Saturday, June 5, 2010


First my apologies for this delayed entry. After taking the truck to the below-mentioned show, several hectic days were spent doing laundry, getting the car ready, and everything else (including work!) that goes with getting the family ready for a road trip. We took a long weekend over Memorial Day and spent it in Avon, North Carolina in the Outer Banks.

Saturday, May 22, I took the truck to the Trinity United Church of Christ's second annual Car & Truck Show on Rt. 212 in Quakertown. I attended their first show last year, and was pleasantly surprised at the large showing. As many of us that regularly attend these events know, many "first time" shows are poorly attended, usually due to lack of communication. However they had a great turnout, so I eagerly filled out the registration form and sent it in a month or two in advance.

This year's show was not as well-attended as their first one, which I am assuming was due to the weather- Mother Nature just wasn't sure what she wanted to do. Many Car Enthusiasts are hesitant to take their "babies" out in any kind of precipitation, even "threatened" precipitation. If there is a guarantee of rain, I will not take mine out- but if it is one of those "partly cloudy with a threat" of rain, I'll go. If I get caught in rain, oh well. This was one of those kinds of days. Nevertheless, they still had about 100 or so vehicles show up.
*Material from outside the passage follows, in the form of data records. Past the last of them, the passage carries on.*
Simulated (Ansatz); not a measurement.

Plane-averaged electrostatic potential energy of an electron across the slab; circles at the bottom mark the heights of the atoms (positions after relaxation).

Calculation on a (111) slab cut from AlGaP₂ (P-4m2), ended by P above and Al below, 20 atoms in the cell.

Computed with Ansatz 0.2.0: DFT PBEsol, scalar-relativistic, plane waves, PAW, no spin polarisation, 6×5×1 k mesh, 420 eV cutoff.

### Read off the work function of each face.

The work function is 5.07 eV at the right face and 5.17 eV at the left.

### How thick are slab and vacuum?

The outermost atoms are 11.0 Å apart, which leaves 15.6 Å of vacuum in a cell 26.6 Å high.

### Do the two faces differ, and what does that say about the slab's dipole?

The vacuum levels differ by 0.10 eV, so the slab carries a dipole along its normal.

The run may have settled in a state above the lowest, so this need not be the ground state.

I had a great spot, too- right under some very nice shade trees!!! Too bad I didn't need them, because as predicted by the "Weather 8-Ball" it was cloudy and overcast all day, with a spattering here and there of sunshine. It was also a bit on the cool side, too. That shade would have been handy last year when I was parked smack in the middle of the place with no shade whatsoever and it was 90 degrees and sunny all day. There were three or four other big trucks there, not as many as last year. A local trucking outfit had two road tractors there, all nicely chromed out and accessorized. I always enjoy looking at "working" trucks that are well cared for. One of them had a set of locomotive air horns mounted just forward of the steps into the passenger side of the cab, just behind the steer axle. The horns were pointing out to the side of the truck. It was very obvious what they were there for, and when I said to the owner "blind spot horn, huh?" he just smiled and winked. For those of you who drive cars and know nothing about tractor trailers, never get in their blind spot on the right side, and never, ever come up on their right-hand side when they take a wide swing in an intersection to make a right-hand turn. You'll get the locomotive horns right in your ears.

It was a nice day, with lots of cheap home made food courtesy of the church's ladies auxiliary (highly recommend the hot german bacon-potato salad and the pulled-pork barbeq sandwiches!!!) Came home with the first-place trophy for "Heavy Truck."